Since China’s accession to the World Trade Organization (WTO) in 2002, China has seen a rapid increase in the volume of inbound M&A consummated by foreign investors. What follows is a high-level overview of the primary issues for foreign investors to consider when contemplating inbound M&A transactions in mainland China. These issues are: (I) market entry; (II) players; (III) regulatory approval and examination process; (IV) defenses to a hostile takeover and (V) other special issues (foreign exchange control and local law and governmental requirements).

  1. Market Entry

Market entry should be the starting point for a foreign investor contemplating an M&A transaction in China. After China acceded to the WTO, the government substantially revised a policy regarding foreign investment in China, opening certain industries to foreign investors and restricting or prohibiting foreign investment in other industries, in line with its WTO commitments. The policy is updated every three or four years. There is no single concern that determines which industries are open and which are restricted or prohibited; rather, a host of issues specific to each industry are considered. This policy applies to all foreign investment and does not permit case-by-case analysis.

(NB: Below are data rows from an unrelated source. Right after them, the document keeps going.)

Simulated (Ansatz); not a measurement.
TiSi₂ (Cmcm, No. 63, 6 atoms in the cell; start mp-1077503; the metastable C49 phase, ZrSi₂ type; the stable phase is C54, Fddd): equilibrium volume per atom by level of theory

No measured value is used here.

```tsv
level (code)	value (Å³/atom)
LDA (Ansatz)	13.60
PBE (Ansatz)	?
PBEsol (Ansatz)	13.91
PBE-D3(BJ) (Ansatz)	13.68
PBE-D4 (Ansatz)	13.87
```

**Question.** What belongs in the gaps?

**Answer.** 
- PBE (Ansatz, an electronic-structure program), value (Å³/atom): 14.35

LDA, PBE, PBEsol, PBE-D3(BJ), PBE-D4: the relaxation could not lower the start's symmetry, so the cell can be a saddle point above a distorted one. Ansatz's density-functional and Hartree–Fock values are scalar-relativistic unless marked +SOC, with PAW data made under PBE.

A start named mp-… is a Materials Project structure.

Once the foreign investor determines that foreign investment is allowed in a target industry, it must carefully examine market entry requirements for foreign investment in that industry under Chinese law. Especially important are a) any restrictions on the shareholding percentage of foreign shareholders in a China-based company; b) qualification requirements for foreign investors and c) the level of regulation of the target industry. Examples of highly regulated industries open to foreign investment include banking, insurance, securities and funds. In these industries, foreign investors must receive approval from the appropriate regulatory authority, in addition to complying with standard approval and registration procedures applicable in any sector. Obtaining approval from regulatory authorities in such highly regulated industries generally is difficult and time consuming.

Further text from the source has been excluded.